Tags:
The IIS semicolon file extension issue prompted me to jot down some of the rules to implement file uploads securely. This is in particular complex as there is usually no easy way to validate the content of the file.
The overall goal is to build a set of defensive layers that tightly control the process of uploading the file and later retrieval of the file. The user will always interact indirectly with the file and never directly access the file system without application control.
1. Create a new file name
Do not use the user supplied file name as a file name on your local system. Instead, create your own unpredictable file name. Something like a hash (md5/sha1) works as it is easily validated (it is just a hex number). Maybe add a serial number or a time stamp to avoid accidental collisions. You may add a secret to the name to make it harder to guess the file name. If you need to keep the original file name: use a look-up table to link the validated user supplied file name to the server created name.
2. Store the file outside of your document root
If your document root is /var/www/html, create a directory /var/www/uploads and use it to store uploaded files. That way, an attacker will not be able to retrieve the file directly. This will allow you to provide fine grained access control. The file will not be parsed by the server's application language module but the source of the file will be streamed.
3. Check the file size
You should set a maximum file size in the upload form, but remember: It is just advisory. Make sure to check the file size after the upload completed. Be in particular careful if you allow the upload of compressed files and later uncompress them on the server. This scenario is very hard to secure.
4. Extensions are meaningless
The motivation for this post is the ';' issue in IIS. However, even Apache doesn't always behave the way you expect it to. Try 'something.php.x' in Apache and chances are that php code will be executed. Its a feature ? . If you stream a file back to the user, the extension isn't what matters, but the Content-Type header and the file's header. It is best to use the "file" command on unix to check the file type. But even this is not fool proof. It will just check the first few bytes. In PHP for example, a file may start with a GIF header, but later if the PHP engine sees a "<?php" tag, it will happily interpret an embedded PHP script.
5. Try a malware scan
The extension is right, and you checked that the file is actually a valid JPEG file per it's header. However, it could still be a malicious JPEG using one of the many image parser bugs to exploit clients downloading the file. There is no great defense against this as far as I am aware. One possible work around is to "rebuild" the file. Convert the JPEG to a GIF and back to a JPEG. This will likely strip out any malicious feature. But this technique could expose your servers to just the same image parser bugs.

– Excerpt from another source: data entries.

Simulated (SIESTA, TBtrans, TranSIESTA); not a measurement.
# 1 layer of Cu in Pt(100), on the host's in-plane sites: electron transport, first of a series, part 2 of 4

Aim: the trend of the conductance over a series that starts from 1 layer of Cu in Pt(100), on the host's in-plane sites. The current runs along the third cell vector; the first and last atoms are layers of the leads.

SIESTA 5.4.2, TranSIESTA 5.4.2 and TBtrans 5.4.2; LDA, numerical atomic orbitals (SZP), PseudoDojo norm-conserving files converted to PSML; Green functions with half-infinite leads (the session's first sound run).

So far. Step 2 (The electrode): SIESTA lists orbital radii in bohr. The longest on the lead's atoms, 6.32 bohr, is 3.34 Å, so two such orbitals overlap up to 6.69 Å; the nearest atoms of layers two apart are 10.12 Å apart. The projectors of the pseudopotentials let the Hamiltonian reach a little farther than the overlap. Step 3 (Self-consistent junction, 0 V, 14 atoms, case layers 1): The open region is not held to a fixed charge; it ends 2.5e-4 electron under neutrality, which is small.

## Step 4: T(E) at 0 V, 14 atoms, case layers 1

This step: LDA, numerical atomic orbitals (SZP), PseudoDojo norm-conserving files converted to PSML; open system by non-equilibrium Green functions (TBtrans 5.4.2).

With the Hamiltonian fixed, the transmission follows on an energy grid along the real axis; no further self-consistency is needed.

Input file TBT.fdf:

6. Keep tight control of permissions
Any uploaded file will be owned by the web server. But it only needs read/write permission, not execute permissions. After the file is downloaded, you could apply additional restrictions if this is appropriate. Sometimes it can be helpful to remove the execute permission from directories to prevent the server from enumerating files.
7. Authenticate file uploads
File uploads, in particular if these files are viewable by others without moderator review, have to be authenticated. This way it is at least possible to track who uploaded an objectionable file.
8. Limit the number of uploaded files
Many developers limit the file size, but not all limit the number of files uploaded in a request. Make sure to apply reasonable limits. But be also ready for a DoS attack that just uploads a large number of small files. Pick an appropriate directory structure to limit the number of files per directory and pick an appropriate file system.
Conclusion
Let me know if you can think of other issues to consider. Some depend on the application, but the eight above are generic. For example, if you deal with XML files you can validate them against a schema. A text file can be validated based on dictionaries. Particular image formats can be analyzed more closely for malicious content. For PDFs, you can strip out javascript which often causes problems and for HTML you could use libraries like HTML purifier. Using a distinct upload partition can help against having a denial of service attack impact other parts of the system and it will also allow for additional access control. A human moderator may be advisable if inappropriate content is a problem.
Finally: Remember the #1 rule of good web application security. All users are evil!